Why penalising retailers won’t help fight fraud
Australia has finally got serious on its $478 million fight against credit card fraud. But the new regulations may not be the best outcome for those worst affected: retailers.
As repeated cyber breaches and attacks eat away at the profits of Australia’s long-suffering merchants, a new regulatory framework places more onus and cost on retailers through tighter authentication and tougher financial penalties for breaches.
Naturally, it’s fair that consumers are prioritised as they are most vulnerable to fraudulent attacks, but AusPayNet’s ruling fails to recognise just how much merchants’ fraud-busting tactics are already costing them — and in some cases, is more than the fraud itself.
Unveiled in July, the framework will impose financial penalties on both retailers and issuers for repeated attacks. These will be based on a 20 basis points breach trigger threshold that is backed up by a dollar limit of $50,000 in online fraud per quarter.
The $50,000 ceiling will undoubtedly create concern among online retailers which are the most hit by scammers using stolen card details, a major cost to their business. Coupled with research from Auta, which revealed 62 per cent of surveyed merchants reported false decline rates have increased over the past two years, for some merchants this must feel like a war on two fronts.
To avoid being hit by both fraud and regulatory penalties, it would not be surprising to see retailers become more zealous in their efforts to weed out the scammers. However, by doing so they face the short term costs of false declines and the potential long-term effects of genuine customers being left angry and disgruntled whose cards have been mistakenly flagged as suspect.
This is something merchants cannot afford to spiral, especially given another element of AusPayNet’s framework. If the merchant thresholds are breached for two subsequent quarters, the merchant will be compelled to perform multi-factor authentication on all transactions until their fraud rate falls.
Although not perfect, AusPayNet’s framework marks a significant milestone against CNP fraud, especially in terms of giving consumers greater protection. While for businesses the battle is far from over, there are a number of steps merchants can do to improve customers’ experience and mitigate the effects of false declines.

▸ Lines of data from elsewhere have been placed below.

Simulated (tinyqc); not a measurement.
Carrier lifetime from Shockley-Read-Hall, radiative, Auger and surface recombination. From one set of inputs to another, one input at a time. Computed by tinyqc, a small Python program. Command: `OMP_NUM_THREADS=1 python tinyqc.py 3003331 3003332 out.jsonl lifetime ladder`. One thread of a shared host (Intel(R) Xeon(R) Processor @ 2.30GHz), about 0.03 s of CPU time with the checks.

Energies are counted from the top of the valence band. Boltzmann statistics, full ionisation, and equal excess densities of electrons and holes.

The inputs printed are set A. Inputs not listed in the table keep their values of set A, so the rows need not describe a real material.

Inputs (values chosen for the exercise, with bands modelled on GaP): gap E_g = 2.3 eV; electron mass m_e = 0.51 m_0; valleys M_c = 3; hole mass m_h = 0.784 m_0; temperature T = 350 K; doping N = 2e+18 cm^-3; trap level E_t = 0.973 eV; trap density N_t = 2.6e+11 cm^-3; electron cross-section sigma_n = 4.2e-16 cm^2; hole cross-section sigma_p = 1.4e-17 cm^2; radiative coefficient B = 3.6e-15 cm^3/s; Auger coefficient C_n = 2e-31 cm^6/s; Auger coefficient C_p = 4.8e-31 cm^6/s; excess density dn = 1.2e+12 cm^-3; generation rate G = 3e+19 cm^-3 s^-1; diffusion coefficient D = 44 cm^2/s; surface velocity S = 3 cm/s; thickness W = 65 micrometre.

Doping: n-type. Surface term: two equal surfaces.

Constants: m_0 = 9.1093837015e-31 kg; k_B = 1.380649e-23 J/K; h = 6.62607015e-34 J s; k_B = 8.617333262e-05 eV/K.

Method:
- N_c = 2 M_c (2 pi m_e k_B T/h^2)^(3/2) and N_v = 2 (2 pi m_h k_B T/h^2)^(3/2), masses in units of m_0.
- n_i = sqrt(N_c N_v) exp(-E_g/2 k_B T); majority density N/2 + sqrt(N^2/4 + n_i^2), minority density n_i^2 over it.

These include measuring consumers’ second purchase attempts after a false decline that do not result in a chargeback. This means merchants can assess whether it is likely or not that a false decline was behind the original transaction.
Merchants can also use control groups to understand what legitimate customer behaviour looks like compared to fraudulent activity, and they can fine-tune their fraud management accordingly.
Fraud prevention is no easy task, but merchants must review online payments internally or through a third party to protect their profits and reputations amid a landscape of tighter scrutiny and regulation in Australia.
There is a balance to strike with which merchants choose to prioritise you must, of course, consider the resources available to you. But if prevention becomes costlier than the effects, then surely it is worth it for any online retailer to take the problem seriously.